Lahaina Locals Continue to Face Challenges after Maui Wildfires; Road to Reconstruction Still in Early Stages

Kayo Goto / The Yomiuri Shimbun
Ai Hironaka, a Japanese monk at Lahaina Hongwanji Mission, stands in the ruins of the main building of the temple lost to wildfires in Maui, Hawaii, on Dec. 21.

MAUI, Hawaii — All areas in Lahaina in western Maui, Hawaii, affected by the wildfires that struck in August were reopened on Dec. 12, with access limited to daytime hours. I visited the area on Dec. 21 to see the recovery effort.

When I entered the Lahaina Historic District, once the capital of the Hawaiian Kingdom in the 19th century, the prosperity of the island’s premier tourist destination was nowhere to be found. Historic landmarks, including the Pioneer Inn, a hotel established in 1901, had been consumed by the fires. Front Street, known for its seaside dining establishments offering beautiful sunset views, was also lost.

The fires, which started on Aug. 8, spread quickly down the mountainside, driven by strong winds. Almost a month later, Lahaina was able to declare the fire extinguished. Nearly half of the town had been engulfed by the flames, with more than 2,200 homes destroyed and 100 lives lost.
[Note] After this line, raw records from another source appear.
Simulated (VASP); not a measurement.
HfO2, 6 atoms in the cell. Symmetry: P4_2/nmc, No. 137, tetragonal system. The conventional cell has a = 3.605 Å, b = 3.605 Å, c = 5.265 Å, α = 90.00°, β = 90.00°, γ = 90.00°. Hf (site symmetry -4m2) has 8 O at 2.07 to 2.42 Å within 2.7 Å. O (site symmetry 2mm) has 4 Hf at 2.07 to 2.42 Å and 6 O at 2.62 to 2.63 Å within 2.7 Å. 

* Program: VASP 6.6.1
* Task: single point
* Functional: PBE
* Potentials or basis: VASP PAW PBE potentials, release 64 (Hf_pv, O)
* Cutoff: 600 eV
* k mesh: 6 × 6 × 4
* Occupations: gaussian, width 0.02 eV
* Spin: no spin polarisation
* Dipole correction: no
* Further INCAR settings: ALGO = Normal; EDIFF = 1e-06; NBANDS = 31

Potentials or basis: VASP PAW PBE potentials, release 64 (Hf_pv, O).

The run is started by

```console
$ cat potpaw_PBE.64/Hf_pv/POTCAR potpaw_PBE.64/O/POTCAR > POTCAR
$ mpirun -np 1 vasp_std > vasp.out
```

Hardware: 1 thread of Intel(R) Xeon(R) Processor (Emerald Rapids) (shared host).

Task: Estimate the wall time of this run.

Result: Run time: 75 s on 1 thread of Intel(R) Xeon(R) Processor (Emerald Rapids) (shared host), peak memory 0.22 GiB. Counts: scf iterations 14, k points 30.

More than three months have passed since the fires were extinguished, however, the removal of hazardous material — a process known as Phase 1 — has only recently been completed, and debris remains. The town, bearing extensive fire damage reminiscent of the aftermath of an air raid, was shrouded in a deathly silence, underscoring the challenges of reconstruction.

Phase 2, involving the removal of the remaining ash and debris, is set to start early next year. This process is expected to take six to nine months. Infrastructure restoration, including the replacement of contaminated water pipes, may take two to three years. Hawaii Gov. Josh Green has indicated that rebuilding the town will likely take at least five years.

Residents entering affected areas are provided with protective gear by a nonprofit organization to protect themselves from hazardous materials. Signs put up by the U.S. Environmental Protection Agency notifying the completion of the removal of arsenic, lead, and other substances from the surface of the debris, were placed at the entrances of affected properties. In small letters at the bottom, the signs warned, “Ash and other materials remain a health hazard.”

Kayo Goto / The Yomiuri Shimbun
Charred cruisers piled up near the harbor in Maui, Hawaii, on Dec. 21.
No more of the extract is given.